Emeritus Pope Benedict

"Not Mission, but Dialogue"

Pope Emeritus Benedict clarifies his controversial views on the relationship between Jews and Christians

Christian M. Rutishauser


[Unofficial translation from Neue Zürcher Zeitung [The New Zurich Times], December 1, 2018, p. 45.]


Joseph Ratzinger/Benedict XVI published in July an essay on the theology of Judaism in the journal Communio in which he wants to bring distinctions to the 2015 document of the Pontifical Commission [for Religious Relations to the Jews]. The document reflects on the relationship between Judaism and the Church. Since then, a debate with visceral energy has been underway. The achievements of the Jewish-Catholic dialogue since Vatican II are at stake.

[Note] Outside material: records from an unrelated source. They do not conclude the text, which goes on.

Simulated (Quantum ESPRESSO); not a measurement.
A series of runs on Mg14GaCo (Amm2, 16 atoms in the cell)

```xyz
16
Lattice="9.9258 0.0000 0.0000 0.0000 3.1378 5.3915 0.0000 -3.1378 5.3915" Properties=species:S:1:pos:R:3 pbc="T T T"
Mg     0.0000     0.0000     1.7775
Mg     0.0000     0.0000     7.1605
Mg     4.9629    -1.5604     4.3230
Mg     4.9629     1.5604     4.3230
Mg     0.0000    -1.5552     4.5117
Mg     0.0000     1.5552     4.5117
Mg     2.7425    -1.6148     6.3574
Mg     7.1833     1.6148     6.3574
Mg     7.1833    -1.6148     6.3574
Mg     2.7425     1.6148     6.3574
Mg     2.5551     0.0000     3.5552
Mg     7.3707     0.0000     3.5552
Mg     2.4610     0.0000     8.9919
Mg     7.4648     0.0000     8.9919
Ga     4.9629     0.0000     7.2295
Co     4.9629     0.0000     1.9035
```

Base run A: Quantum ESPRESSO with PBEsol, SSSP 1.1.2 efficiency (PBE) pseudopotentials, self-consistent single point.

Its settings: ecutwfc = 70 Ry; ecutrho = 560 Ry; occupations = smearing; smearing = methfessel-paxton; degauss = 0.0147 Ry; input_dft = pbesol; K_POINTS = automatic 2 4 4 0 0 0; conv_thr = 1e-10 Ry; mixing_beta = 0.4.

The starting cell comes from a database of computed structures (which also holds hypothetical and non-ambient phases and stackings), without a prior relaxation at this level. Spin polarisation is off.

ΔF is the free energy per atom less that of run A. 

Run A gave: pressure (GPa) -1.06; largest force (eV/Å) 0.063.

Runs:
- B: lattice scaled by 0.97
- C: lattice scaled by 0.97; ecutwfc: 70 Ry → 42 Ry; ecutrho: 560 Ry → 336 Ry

In German-speaking countries alone there have appeared thirty contributions. Now Benedict feels compelled to speak again. Noticeably provoked, he took the floor in the December issue of the Herder-Korrespondenz and provides a "correction" in the face of the "prevailing controversy in Germany over my contribution.”

Benedict defends his statement that there has never been a defined theory of supersessionism, that is, the doctrine that the Church has replaced Judaism in salvation history. Nevertheless, even theologians who interpret his essay favorably have shown that the belief that the Church is the "true Israel" has characterized Catholic theology since antiquity. So it is point versus point. It's more about the conceptual terminology to set the record straight.

Who is the "true Israel"?

To understand the current debate the second point is more interesting: Benedict presents Judaism and Christianity as two different traditions of interpretation of the Hebrew Bible, as is undisputed today in professional circles. This is "best formulated so far in the document of the Pontifical Biblical Commission 'The Jewish People and Their Sacred Scriptures in the Christian Bible' of May 24, 2001.” This text dates from the time when Ratzinger was prefect of the Congregation for the Doctrine of the Faith. And he continues: “Today, in terms of content and methodology, this document should set the path for Jewish-Christian dialogue. My contribution published in Communio followed this stipulation.” 

Thus, Benedict does not take up the document of the Pontifical Commission [for Religious Relations with the Jews] of 2015, which outlined the relationship between Judaism and Christianity in terms of systematic theology. He calls that merely a "successful synthesis of the theological reflection that arose after the Second Vatican Council.” The publication of his essay, which emerged from a kind of commentary on the 2015 document, could only have come about because he was not satisfied with its systematic classification of Judaism and the Church.

The document, to Benedict’s mind, provides only a good summary of the state of the discussion. His own essay was intended to correct it by means of clarification. In fact, Benedict presents a definition of the Jewish-Christian relationship with a distinctly different accent. Far away is his statement from an ecclesiastical theology. For the dialogue with Judaism, however, he starts from the document of the Biblical Commission, which speaks appreciatively of the history of Christian and Jewish biblical interpretation.

The place of Judaism!

The ongoing debate is thus predominantly internal to the church and in nature a work of systematic theology. It revolves around the question of what place post-biblical Judaism has for the Christian faith. If this place remains vaguely positive in Benedict's view, and it shows itself above all in the fact that Christians can learn something from Jewish biblical interpretation, then a Catholic theology that has grown out of the Jewish-Christian dialogue in general must also give Judaism an important place in salvation history.

Such striving for the articulation of Christian faith has always happened at the expense of Judaism in history. Only Nostra Aetate brought about a change. So it is not surprising that in the current debate Jews have reacted very critically to Benedict's Communio essay. Benedict himself, as well as Cardinal Koch, had to assure Jewish interlocutors that the Jewish-Catholic dialogue was not being called into question. In the just-published corrective, Benedict now explains clearly and explicitly as never before, and without even appealing to the complex, theological discussion, that there is no mission to the Jews.

The mission of the Risen One to baptize all people and to make them disciples of Jesus is aimed at all peoples to guide them to the "unknown god"; this is the God of the Jews. "For Israel, therefore, there was and is no mission, but the dialogue about whether Jesus of Nazareth is the 'Son of God, the Logos,'" says Benedict. However, this is a dialogue between equals only if this is not the only and obligatory subject of the dialogue, and only if Judaism, in its unbroken covenant with God, is recognized irrespective of christological questions.


Christian M. Rutishauser is Provincial of the Swiss Jesuits.